The clump of trees had resolved itself into a cluster of houses. Well I say houses. From this distance they looked more like Mongolian Yurts. Our boatman cut his speed as we approached the first of these and we chugged past these as the channel extended deep into the village centre. After seeing a few isolated huts; probably store rooms, I realised the village itself was on a raised muddy island in the middle of the flooded grasslands. Perched on slightly higher grasses, but still with their feet in the water, hefty cattle obviously content in water ambled in front of the boat and peered at us with dull eyes. While the majority of the village was in one large island and densely packed, we made our way to a second smaller island with just a small cluster of buildings, and I clocked there were several of these smaller “suburbs” dotted around the plain.
Here we were to meet out main contact in the village – a guy who works as the local liaison for the Fisheries Department and is secretary of the local fisherfolk association. We had to cut the boat’s motor to reduce our wash, but there were eager people nearby who were willing to tow us in. Unfortunately the one that reached us first was the town drunk; at least he was amiable but he both had a problem keeping upright waist high in water, and also wanted to talk extensively. This might have been OK but his English was very limited and the conversation kept heading towards money and alcohol. Eventually the other visitors prised his hands off our boat and we were safely delivered at the secretary’s house. We were immediately invited in to his house – a long substantial reed walled house with tarpaulin roof. Inside was one large room, subdivided with low walls into a sleeping area. On top of all the clothes that the family owned – piled high as if ready for a jumble sale, was a reed mat covered in very small fish. The smell in the house was also piscine; I supposed it mattered little that the odour must work its way into their garments as these villagers ate, caught, dealt with, sold, and of course excreted fishy products. The smell of fish must be as normal as pot pourri in other houses.

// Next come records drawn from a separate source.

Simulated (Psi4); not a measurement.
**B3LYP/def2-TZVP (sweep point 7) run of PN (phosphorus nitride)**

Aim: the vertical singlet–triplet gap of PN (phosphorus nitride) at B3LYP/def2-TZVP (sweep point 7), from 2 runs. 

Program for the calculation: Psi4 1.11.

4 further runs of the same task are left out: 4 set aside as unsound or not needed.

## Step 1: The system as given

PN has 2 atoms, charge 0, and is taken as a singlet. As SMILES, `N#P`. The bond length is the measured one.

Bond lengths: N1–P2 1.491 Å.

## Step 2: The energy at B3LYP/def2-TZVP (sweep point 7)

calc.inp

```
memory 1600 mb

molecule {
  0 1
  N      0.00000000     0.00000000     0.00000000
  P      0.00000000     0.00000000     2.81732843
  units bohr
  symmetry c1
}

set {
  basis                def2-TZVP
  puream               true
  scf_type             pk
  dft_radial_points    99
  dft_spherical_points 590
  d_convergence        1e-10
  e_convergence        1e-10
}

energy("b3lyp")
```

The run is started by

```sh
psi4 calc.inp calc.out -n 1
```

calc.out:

As well as the fish stacked on the clothes, above the cooking hearth at the back of the hut were trays of more fish being smoked and cured. They shrivel up so much as they dried that they look most unappetising, but in the absence of ice boxes and fridges in many villages this is often the only way to keep fish edible for more than a day. The ice that ends up in the village is expensive and is preserved for use in selling valuable fresh fish to distant urban markets; where opinions about what food should look like are more sensitive than in rural Zambia.